2. A method according to claim 1 wherein said matching comprises identifying all state sequence pairs from each said Finite State Machine, said state sequence pairs comprising starting and ending states linked by at least one path.

3. A method according to claim 2 wherein said matching further comprises identifying all said state sequence pairs corresponding to each leaf node of said regular expression tree, each said state sequence pair thereby forming a separate list of state sequences associated with said leaf node.

4. A method according to claim 2 wherein said matching further comprises constructing a plurality of lists of said state sequence pairs corresponding to each non-leaf node of said regular expression tree.

5. A method according to claim 4 wherein said constructing comprises propagation of state sequence pairs of child nodes of said non-leaf nodes.

6. A method according to claim 5 wherein said propagation comprises combining said state sequence pairs of said child nodes if said non-leaf node is an OR node.

7. A method according to claim 5 wherein said propagation comprises a joining operation between said state sequence pairs of said child nodes if said non-leaf node is a SEQ node.

8. A method according to claim 7 wherein said joining operation comprises sub-operations on first and second lists of state sequence pairs, said sub-operations resulting in formation of a third list of state sequence pairs.

9. A method according to claim 8 wherein said third list is formed by performing a join operation on each and every state sequence pair of said first list with each and every state sequence pair of said second list.

10. A method according to claim 8 wherein said third list comprises state sequence pairs whose starting state is the starting state of said first list and whose ending state is the ending state of said second list.

11. A method according to claim 1 wherein said regular expression tree comprises leaf and non-leaf nodes, wherein each said node is associated with a minimum instance number and a maximum instance number.

12. A method according to claim 2 wherein said matching comprises flattening said regular expression tree if a root node of said regular expression tree is a SEQ node.

13. A method according to claim 12, wherein said flattening of said regular expression tree comprises promoting grand child nodes of said root node to be immediate children of said root node if their parent is also a SEQ node and if minimum and maximum instance numbers associated with said parent node equal one.

14. A method according to claim 2 wherein if a root node of said regular expression tree is a leaf node, said matching comprises constructing and analysing a flattened regular expression tree equivalent to said regular expression tree, said flattened regular expression tree being formed by inserting a SEQ node as a parent node of said leaf node.

15. A method according to claim 2 wherein if said regular expression tree comprises a root OR node, said matching comprises constructing and analysing a plurality of flattened regular expression trees which are collectively equivalent to said regular expression tree, each said flattened regular expression tree being equivalent to a subtree rooted at a child node of said root OR node.

16. A method according to claim 15 wherein said constructing of said flattened expression trees is performed recursively.

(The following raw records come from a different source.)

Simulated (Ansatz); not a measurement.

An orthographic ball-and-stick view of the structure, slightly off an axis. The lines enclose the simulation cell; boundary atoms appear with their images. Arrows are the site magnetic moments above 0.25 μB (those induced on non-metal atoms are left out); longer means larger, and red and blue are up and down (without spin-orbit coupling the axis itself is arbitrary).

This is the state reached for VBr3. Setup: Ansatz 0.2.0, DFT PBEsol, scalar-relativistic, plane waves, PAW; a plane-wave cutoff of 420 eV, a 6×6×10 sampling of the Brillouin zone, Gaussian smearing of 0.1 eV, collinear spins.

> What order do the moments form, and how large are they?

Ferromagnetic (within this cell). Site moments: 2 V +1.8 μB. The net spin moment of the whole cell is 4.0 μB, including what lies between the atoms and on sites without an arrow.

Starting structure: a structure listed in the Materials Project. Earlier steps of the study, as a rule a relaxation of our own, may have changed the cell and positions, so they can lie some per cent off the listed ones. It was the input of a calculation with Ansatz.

17. A method according to claim 12 wherein said matching comprises a matching operation between child nodes of said root node and said constituent parts of said sub-format.

18. A method according to claim 17 wherein said matching operation proceeds from left to right across said regular expression tree beginning with the left most child node of said root node and the left most constituent part of said sub-format.

19. A method according to claim 17 wherein said matching operation comprises a plurality of sub-matching operations, each said sub-matching operation comprising matching at least one said child node of said root node with each said Finite State Machine representing one of said constituent parts of said sub-format.

20. A method according to claim 19 wherein said at least one child node comprises a sequence of said child nodes.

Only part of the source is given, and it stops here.